Netanyahu called on Palestinian leader Abbas to accept a Jewish state |
Israel's Prime Minister Benjamin Netanyahu has rejected American pressure to make significant concessions and has said that Israel “will not return to the indefensible boundaries of 1967” in a major speech to US Congress on 24th May.
Speaking to a largely sympathetic Congress, Netanyahu repeatedly argued that he was prepared to make 'painful sacrifices' including a partial pullout from the West Bank, but said Israel would retain control of the larger Jewish settlements in the area.
US President Barack Obama gave a landmark speech on Thursday 19th May in which he argued that a future Palestinian state must be based on the borders that existed before the 1967 Arab-Israeli War.
Netanyahu said Israel recognised that any Palestinian state had to be large enough to be politically and economically viable, but said a return to the 1967 borders was impossible because of the large number of Israelis now living in the territory beyond them.
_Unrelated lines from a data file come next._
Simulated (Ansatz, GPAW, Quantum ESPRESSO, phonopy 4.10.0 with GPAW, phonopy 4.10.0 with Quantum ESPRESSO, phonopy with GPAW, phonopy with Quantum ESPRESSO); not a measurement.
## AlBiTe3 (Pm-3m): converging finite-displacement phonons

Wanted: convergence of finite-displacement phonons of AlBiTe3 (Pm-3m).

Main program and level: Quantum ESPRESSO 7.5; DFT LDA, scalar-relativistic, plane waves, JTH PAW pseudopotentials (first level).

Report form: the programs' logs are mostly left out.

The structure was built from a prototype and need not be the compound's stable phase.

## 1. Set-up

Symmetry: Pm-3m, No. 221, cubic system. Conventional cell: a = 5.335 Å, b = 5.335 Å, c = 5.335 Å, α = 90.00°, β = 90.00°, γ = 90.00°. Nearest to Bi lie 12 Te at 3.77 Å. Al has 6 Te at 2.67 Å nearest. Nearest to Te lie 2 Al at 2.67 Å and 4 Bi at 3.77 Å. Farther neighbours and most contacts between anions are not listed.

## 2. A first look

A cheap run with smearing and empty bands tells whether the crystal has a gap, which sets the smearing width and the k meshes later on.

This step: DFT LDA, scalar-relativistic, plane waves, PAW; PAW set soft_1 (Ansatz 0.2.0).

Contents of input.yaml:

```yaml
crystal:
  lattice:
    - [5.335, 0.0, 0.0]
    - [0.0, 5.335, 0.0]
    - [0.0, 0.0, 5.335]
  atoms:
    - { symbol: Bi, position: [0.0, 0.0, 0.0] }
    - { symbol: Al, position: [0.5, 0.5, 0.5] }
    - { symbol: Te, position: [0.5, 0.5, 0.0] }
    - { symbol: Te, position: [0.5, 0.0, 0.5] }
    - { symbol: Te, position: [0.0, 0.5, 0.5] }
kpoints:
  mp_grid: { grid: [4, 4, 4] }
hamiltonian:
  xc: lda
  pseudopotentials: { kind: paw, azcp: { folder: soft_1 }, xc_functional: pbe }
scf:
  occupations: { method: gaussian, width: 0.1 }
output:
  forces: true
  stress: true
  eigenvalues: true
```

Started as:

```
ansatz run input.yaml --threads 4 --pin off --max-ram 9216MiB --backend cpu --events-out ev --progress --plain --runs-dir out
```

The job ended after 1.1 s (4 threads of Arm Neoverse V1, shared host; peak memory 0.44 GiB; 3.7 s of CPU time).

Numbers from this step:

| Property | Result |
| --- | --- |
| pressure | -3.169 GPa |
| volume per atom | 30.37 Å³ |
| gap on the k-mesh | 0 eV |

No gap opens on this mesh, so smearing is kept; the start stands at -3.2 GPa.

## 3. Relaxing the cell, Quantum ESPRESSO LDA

“Israel will be generous on the size of the Palestinian state, but will be very firm on where we put the border with it,” he said.
“Israel will be generous on the size of the Palestinian state, but will be very firm on where we put the border with it,” he said.
He also reasserted Israel's claim to the West Bank, called Judea and Samaria in Israel. "In Judea and Samaria, the Jewish people are not foreign occupiers," he said.
"We're not the British in India. We're not the Belgians in [the] Congo. This is the land of our forefathers.”
Palestinian National Authority President Mahmoud Abbas expressed deep outrage over Netanyahu's speech, and said he was determined to approach the UN General Assembly in September, looking for state recognition, despite the fact that Obama had rejected it.
Abbas was quoted in Xinhua as saying a Palestinian state must have borders with Jordan, Egypt and Israel and said he was sticking with the Fatah-Hamas reconciliation deal signed earlier this month, which Netanyahu had encouraged him to “tear up”.
Palestinian chief negotiator Saeb Erekat said the speech proved Israel was not interested in peace.
"He dictated that Jerusalem will be undivided, that refugees cannot return, that his army will remain on the borders, that his settlements will be expanded and kept, that he wants Palestine to be demilitarised," Erekat said, according to the BBC.
Netanyahu spoke on the touchy issue of the right of return, and said that Palestinians will not get a right of return to Israel. Refugees in Jordan, Lebanon and across the Palestinian diaspora want to be able to return to the homes they left in Israel.
According to the New York Times, Israeli officials say a flood of returnees would mean more Arabs than Jews in Israel, thereby compromising its identity as a Jewish nation.
Netanyahu also refused to budge on the issue of Jewish settlements, saying new boundaries would have to incorporate the large settlement areas in the suburbs of Jerusalem and Tel Aviv.
He insisted that any peace deal would have to include an Israeli Army presence along the Jordan River.